If communication, empathy, and emotional intelligence are lacking in your business, the answer could lie in interpersonal skills. Discover what they are, why you need them, and how they can transform your management and leadership skills for the better.
What Are Interpersonal Skills for Managers?
Also known as social skills or people skills, interpersonal skills are the vital link that enables managers to connect with employees on the same level. They include how managers interact, build relationships, inspire, and gain respect from employees. They’re linked more with soft skills than hard skills,
Interpersonal skills allow them to make constructive criticism, address persistent issues, give praise, and create meaning behind the tasks that each person does regularly. More than anything, they allow managers to understand the root causes and ideas behind employee behavior and motivation.

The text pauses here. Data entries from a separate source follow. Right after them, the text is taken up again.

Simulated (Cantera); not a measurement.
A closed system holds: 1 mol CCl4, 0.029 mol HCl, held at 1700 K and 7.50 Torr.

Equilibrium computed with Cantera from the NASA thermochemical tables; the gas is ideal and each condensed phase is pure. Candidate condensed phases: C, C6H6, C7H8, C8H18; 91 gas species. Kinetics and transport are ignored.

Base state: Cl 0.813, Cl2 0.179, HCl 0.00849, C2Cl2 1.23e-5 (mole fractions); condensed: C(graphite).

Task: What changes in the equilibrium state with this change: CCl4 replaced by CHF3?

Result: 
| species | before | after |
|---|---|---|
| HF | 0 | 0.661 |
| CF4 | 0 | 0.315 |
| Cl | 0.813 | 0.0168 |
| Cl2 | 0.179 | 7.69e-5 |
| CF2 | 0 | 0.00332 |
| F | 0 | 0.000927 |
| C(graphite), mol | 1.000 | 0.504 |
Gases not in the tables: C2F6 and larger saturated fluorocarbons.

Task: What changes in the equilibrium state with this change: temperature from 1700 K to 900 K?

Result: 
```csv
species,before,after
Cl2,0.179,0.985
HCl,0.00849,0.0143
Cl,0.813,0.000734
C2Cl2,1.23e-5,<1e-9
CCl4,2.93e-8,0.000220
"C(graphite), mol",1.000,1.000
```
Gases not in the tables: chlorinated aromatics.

Through verbal and nonverbal communication, cooperation, active listening, problem-solving, and more, managers can stand on the same emotional and mental plane as their team members. Interpersonal skills for managers are more than just communicative ideas. They’re a holistic approach to a deeper understanding of each other as workers — and as individuals.
Why Are Interpersonal Skills for Managers Important?
Interpersonal skills aren’t the only soft skills vital to managers, but they can make a pronounced difference in the day-to-day lives of employees and managers themselves — even employees can benefit from interpersonal skills training. With a concerted approach to interpersonal skills, you elicit a sense of teamwork and build trust, which can make a huge difference in how your team approaches issues and workflow. That is to say — the importance of interpersonal skills cannot be understated.
For managers, an interpersonal skill set can solve many issues that arise over time. They can:
- Address performance problems
- Traverse the unexpected
- Aid in conflict management and conflict resolution
- Help you adjust your approach to individual employees
- Solve problems that arise from a lack of communication skills — including verbal, written, and body language.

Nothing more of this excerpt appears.